In nature there are neither rewards nor punishments; there are consequences.

Robert Green Ingersoll

JanusIn their pantheon of deities, the ancient Romans held the god Janus to be the keeper of commencements, terminations, and transitions. Due to his horological nature, he was always depicted as a man having a bifurcated visage, able to view both the future and the past simultaneously.

Skip ahead a score of centuries to the late 1600s, when Issac Newton (not yet a “Sir”) presented his powerhouse work Principia Mathematica Philosophiae Naturalis, which, among other things, contained the game-changing Laws of Motion. The third law, perhaps the best known of the triad, states that, “For every action, there is an equal and opposite re-action.” Hit the pool ball with a cue and the ball “pushes” back on the cue and rolls forward…and hopefully into the pocket.

So what do an ancient bust and a lonely scientist have to do with the predictability of your future? Some esoteric incantation that opens a portal in the cosmos and channels the totality of your existential choices? A cryptic algorithm that maps out with Occam-like precision the certain course of coming events? Hardly. The god and the professor coalesce in the concept of

consequences

– a concept that could save your life.

Ground Rules

Without diving needlessly into the yawning chasm of epistemological development, let’s lay out some simple preliminary ideas. The central absolute upon which the whole argument articulates is this: there is nothing – save one thing – that you are not allowed to do. Nothing. You can give and steal, kill and heal, exhort and debase, create and destroy. You are completely and utterly free to chose any thoughts, words, and actions that are available to the physical and mental faculties of the human race. In this sense you are an unfettered agent with total autonomy over your existential reality.

At this point, you might be thinking, “Citizen, you’re loosing touch with reality. I can’t chose to launder money or steal a vehicle or burn a building because our laws prohibit these types of activities.”

Wrong. The fact that you live in a society founded upon moral principles which are enacted, enforced, and interpreted by a ruling power is subservient to the a priori fact that you are able to choose. Unless you are physically incapable of doing so, there is nothing preventing you from stealing the car. Even the law is not stopping you. It can only impose upon you the consequences of undertaking such an action.

The great truth, ladies and gentlemen, is that the only thing in life which you are not free to choose is the consequence that accompanies a particular decision. Consequence is inextricably entwined with the nature of choice itself; namely, that decisions are made because they are known – consciously or subconsciously – to produce a particular result. You eat because you know – consciously – that it will slake your hunger and – subconsciously – because it is essential to your continued physical existence (few people habitually think of a sandwich as their guardian against impending death). The consequence of eating – inherent in the action and completely outside of your control – is the support of metabolic processes within your body’s eleven elementary systems.

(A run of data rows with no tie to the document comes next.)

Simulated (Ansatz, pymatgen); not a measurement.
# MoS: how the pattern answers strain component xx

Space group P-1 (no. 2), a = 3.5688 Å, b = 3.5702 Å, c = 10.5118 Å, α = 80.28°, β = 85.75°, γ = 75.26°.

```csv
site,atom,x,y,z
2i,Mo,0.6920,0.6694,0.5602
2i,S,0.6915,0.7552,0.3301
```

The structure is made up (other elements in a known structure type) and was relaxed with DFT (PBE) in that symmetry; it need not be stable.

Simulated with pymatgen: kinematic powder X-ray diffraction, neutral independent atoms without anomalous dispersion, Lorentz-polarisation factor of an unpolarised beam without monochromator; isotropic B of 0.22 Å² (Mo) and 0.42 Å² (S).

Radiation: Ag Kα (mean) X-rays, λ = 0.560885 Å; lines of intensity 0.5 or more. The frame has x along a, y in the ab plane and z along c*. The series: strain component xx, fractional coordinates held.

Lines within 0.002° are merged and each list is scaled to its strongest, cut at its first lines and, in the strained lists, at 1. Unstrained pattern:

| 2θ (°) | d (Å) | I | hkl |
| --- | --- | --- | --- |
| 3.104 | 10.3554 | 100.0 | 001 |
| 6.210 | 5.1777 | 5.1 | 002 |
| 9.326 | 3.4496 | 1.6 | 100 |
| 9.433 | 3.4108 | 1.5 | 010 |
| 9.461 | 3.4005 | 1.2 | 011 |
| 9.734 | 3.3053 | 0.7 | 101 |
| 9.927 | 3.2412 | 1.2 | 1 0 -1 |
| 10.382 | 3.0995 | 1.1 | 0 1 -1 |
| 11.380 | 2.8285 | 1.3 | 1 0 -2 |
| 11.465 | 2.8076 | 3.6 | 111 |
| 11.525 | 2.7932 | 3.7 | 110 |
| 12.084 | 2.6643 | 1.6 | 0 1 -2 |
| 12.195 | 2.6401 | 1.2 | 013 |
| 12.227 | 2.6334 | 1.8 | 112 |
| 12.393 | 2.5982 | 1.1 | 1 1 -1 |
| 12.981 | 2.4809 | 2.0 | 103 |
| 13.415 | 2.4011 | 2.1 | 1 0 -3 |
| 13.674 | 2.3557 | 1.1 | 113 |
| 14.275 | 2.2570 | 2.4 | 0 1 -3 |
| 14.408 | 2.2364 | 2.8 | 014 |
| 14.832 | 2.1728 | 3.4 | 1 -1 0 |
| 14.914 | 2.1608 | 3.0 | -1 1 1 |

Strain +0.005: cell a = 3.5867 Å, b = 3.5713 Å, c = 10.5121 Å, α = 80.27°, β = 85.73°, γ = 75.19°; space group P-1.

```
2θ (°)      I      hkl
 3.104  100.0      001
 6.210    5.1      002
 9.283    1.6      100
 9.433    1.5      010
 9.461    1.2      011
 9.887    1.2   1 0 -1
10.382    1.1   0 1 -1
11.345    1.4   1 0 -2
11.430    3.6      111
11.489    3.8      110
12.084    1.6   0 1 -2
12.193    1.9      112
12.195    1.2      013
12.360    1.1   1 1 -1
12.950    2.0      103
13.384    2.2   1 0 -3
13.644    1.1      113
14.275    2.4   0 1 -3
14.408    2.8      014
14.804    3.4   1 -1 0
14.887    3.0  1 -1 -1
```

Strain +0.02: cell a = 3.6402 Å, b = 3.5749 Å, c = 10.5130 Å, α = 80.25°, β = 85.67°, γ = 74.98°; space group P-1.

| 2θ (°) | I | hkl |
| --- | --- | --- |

In the same manner, you are permitted to take a five-finger discount on the hypothetical automobile, but you cannot select the consequences associated with that decision: courtrooms, jail time, family embarrassment…regrets.* There is no alternative. These are unselectable outcomes. It’s the Third Law of Motion manifesting as clear as day:

Striking the pool ball with your cue: autonomous choice.

Rolling pool ball: predetermined consequence.

The takeaway here is that you cannot argue with the operation of a law. If you jump off your roof wholeheartedly believing that you can soar to the heavens, your broken legs will win the case for gravity every time.

In the next post, we’ll come full circle to Janus and the knowability of your future. For now, take some time to let the concept of consequences really sink into your consciousness.

What consequences have you endured as a result of your choices?

– CD

*While some may argue that you would avoid the consequences of grand theft auto if you were never apprehended, I posit that you would still suffer some manner of derogatory derivatives: a guilty conscience, paranoia, and continuing moral decay, for example.